Today’s readings (click below to open in new tab/window):
Psalms 135; 145, Isaiah 63:1-6, 1 Timothy 1:1-17, Mark 11:1-11


Paul had many words of advice for his young colleague Timothy, a budding evangelist carrying on Paul’s mission to spread the Gospel to the Gentiles. He warned Timothy to speak out against the heresies that were gaining popularity among the church at Ephesus.  One of these heresies was Gnosticism, or the belief that a few special people were privileged to learn secret knowledge about the true nature of God and Christ. Some people also obsessed over genealogies and myths because they believed these contained hidden messages and information.

We don’t really have Gnostic cults today, but there are still those who insist the Bible somehow contains secret knowledge that waits to be unlocked. We can read about alleged “Bible codes” which reveal ambiguous messages that can be found in any sufficiently long text, or special prayers that are cobbled together like magic spells to achieve specific results. Some churches even have levels of access that are supposedly revealed with spiritual maturity but seem directly related to the size of one’s donations.

These distractions from the true Gospel message have one thing in common: the illusion of control. For some people, knowing the secret codes gives them a sense of power over their own lives or the lives of others. In some cases, it even gives them a sense of  power over God, like having the PIN to a divine ATM.

One of the beauties of the Gospel is that it is free and accessible to all who would accept it. There is no monetary price of admission and no inner circle to penetrate. It is worth our lifelong study, and it is certainly to our benefit to seek wisdom from others who have studied it, but true bearers of the Gospel know it demands to be shared indiscriminately.

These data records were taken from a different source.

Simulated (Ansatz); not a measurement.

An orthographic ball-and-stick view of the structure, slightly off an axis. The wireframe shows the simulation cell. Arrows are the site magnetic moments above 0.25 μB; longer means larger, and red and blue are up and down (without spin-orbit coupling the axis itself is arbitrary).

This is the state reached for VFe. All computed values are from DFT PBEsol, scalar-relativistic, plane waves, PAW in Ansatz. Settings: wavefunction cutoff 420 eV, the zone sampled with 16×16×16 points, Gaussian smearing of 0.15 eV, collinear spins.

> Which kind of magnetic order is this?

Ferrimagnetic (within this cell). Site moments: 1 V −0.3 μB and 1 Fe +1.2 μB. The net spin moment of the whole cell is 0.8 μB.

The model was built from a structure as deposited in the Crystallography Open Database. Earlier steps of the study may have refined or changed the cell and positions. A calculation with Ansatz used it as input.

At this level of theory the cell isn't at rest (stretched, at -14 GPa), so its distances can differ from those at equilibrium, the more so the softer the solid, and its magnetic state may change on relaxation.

Some people – from conspiracy theorists to serious theologians – get so caught up in controlling the Gospel message that they forget to surrender to it. Of course we want to understand the Bible, but Jesus didn’t invite us to become Bible trivia experts; he invited us to follow him in loving one another.

Comfort: Jesus is eager to be revealed to you, not hiding in code.

Challenge: Don’t be seduced by the fads of faith.

Prayer: Thank you God for revealing yourself to us through Christ. Amen.

Discussion: What things do you try to control?